The Fictional Dream and Internal Discorse

         So, what does this have to do with the modes of discourse mentioend above?

         Well, that little bump in conventional internal discourse, where we change from the author's voice to the character's voice, can disrupt the fictional dream.  It's a reminder that the author is still there, in the background, telling the story.  It's like when actors on the stage or screen break the fourth wall and speak directly to the audience: the story stops while the actors tell the audience stuff, reminding them that what's happening is an artifice and not real at all.  Whether that works in stage or cinema is one thing, but we all know telling is anathema in written fiction.

         There is a more intimate version of third person limited called free indirect discourse..  The goal is exactly the synchronization of the character's voice and the author's voice. The author takes on the voice of the character, or, if you prefer, the author's voice mediates that of the character.  The point is, they are merged together.  The author and the character don't have separate and distinct voices.  Thus, the primary need for putting the character's thoughts in italics vanishes.  Indeed, the use of things like italics to show internal thoughts works against the goal of merging the two voices. 

An Example

         Consider the following example.

Marcy huddled in the first pew and stared at the floor. She heaved a shuddering breath, and the heady scent of fresh-cut flowers filled her nose. Lush chords oozed from the organ and silenced the conversations that murmured behind her. Her sister's voice filled the chamber, singing the Kyrie Eleison from Faure's Requiem Mass. Marcy lifted her gaze and dared to glance at the casket. Sorrow and anger clenched her throat and turned her face to stone. She narrowed her eyes.  Lord have mercy, indeed. 


         By the time the readers hit that final sentence, they don't need any direct cue that it's Marcy's thought.  They're right there with her, in her head. 

         The idea is simple, really.  This isn't a form of direct discourse, where we give the readers explicit cues that the text relates Marcie's thoughts.  Instead, we lead the readers to that conclusion indirectly, by putting them deeply in her point of view.  When you eliminate the italics, then instead of directly tagging the phrase "Lord have mercy" as Marcy's interior thought, we've done so indirectly, leaving it to the reader to infer this is Marcy's thought. 

         But of course, it's not quite that simple.  There's more to it . 

         What makes this example work is that everything in this paragraph leads to the final sentence. It starts like a conventional third person limited narrative, where we're in Marcy's head.  Subjective words like "huddled" and "shuddering" give us a sense of her mood.  She inhales "heady" floral scents. Chords "ooze" from the organ and silence the "murmured" conversations. Her sister sings from a requiem mass.  She "dares" to look at the casket. This all leads to her ironic thought at the end, where she translates kyrie eleison in her head.  By the time we hit that final sentence, we don't need the cue that this is her thought.  By omitting the italics, we finalize the merger of the author's voice and Marcy's voice.  Her ironic thought is both indirect and free. 

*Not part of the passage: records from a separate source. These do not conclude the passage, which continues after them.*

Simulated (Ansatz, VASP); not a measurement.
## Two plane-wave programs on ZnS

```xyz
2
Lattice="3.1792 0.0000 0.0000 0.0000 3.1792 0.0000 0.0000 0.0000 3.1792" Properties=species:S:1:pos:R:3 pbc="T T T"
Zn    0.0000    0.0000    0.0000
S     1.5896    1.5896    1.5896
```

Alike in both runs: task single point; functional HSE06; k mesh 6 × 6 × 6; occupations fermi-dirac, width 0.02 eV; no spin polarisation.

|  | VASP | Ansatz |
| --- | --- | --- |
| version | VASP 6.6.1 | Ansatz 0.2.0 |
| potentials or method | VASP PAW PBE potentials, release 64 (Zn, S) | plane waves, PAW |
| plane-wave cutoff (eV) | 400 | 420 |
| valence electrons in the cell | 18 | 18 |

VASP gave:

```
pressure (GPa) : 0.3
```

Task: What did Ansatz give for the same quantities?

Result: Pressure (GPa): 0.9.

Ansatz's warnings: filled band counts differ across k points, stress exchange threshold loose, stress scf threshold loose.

         The irony in this example is of a common use of free indirect discorse, where the character's thought is in juxtaposition to the scene.

         The astute reader will note that in synchronizing the voice of the author with that of the character, free indirect discourse combines features of third person and first person narration. 

         The name, "free indirect discourse," is kind of unfortunate. It's descriptive of both of what you do and what you don't do. The internal discourse of the POV character is both directly quoted but not directly marked, hence it's "indirect."  It's "free" of attributions like "she thought," or "she asked herself," or even italics--what you don't do. But, while this describes what it is, it doesn't describe what it's designed to accomplish or how to do it.  I'd prefer something like "close third person limited" or "deep point of view,"  since the purpose is to decrease the distance between the reader and the POV character, and thus likewise decrease the distance between the reader and the fictional world. 

Conclusion

         Historically, you can find examples of free direct discourse in Jane Austin and Flaubert. Among twentieth century English authors, Joyce, D.H. Lawrence, Virginia Woolf, and Hemingway were masters of this technique. In popular fiction, Elmore Leonard used this technique with at least the same acumen as these other more literary authors. 

         I admit third person limited is hard to learn.  Free indirect discourse is a refined version of third person limited, and it's even harder.  But it's well worth doing, because it increases the intimacy and immediacy of the experience.  It draws the reader more deeply into the story and it better engages the reader's imagination. The reader's imagination is what ultimately breathes life into the story.  Free indirect discourse is another tool in the author's box of tricks to stimulate the reader's imagination.

         As an exercise, consider how the above example would read if the final sentence used one of the forms of discourse listed at the start of this essay: quoted, implied, or reported. In each case, the process of directly establishing Marcy's voice as separate from what has gone before breaks the emotional flow. 

         Free indirect discourse is a specialized technique.  Implicit and reported discourse certainly have a place, and often authors will use all three in the same piece.  For free indirect discourse to work, the author must engage the reader with the POV character in a deep and sustained way.  In third person limited, it's not necessary to constantly immerse the reader in the emotions and sensations of the POV character; all that's required is to establish the point of view.  Absent that sustained immersion, free direct discourse might be confusing, and implicit or reported discourse might be better.  In the example above, try eliminating the sentence, "She narrowed her eyes."  If you do, it's no longer as obvious that the final sentence is Marcy's internal thought but could be just the author's opinion intruding into the text.

         If the author pays attention and takes the reader on a deep dive into the character's head, free indirect discourse a one way to solidify poin of view, enhance the fictional dream, and increase the intimacy and immediacy of your fictional world.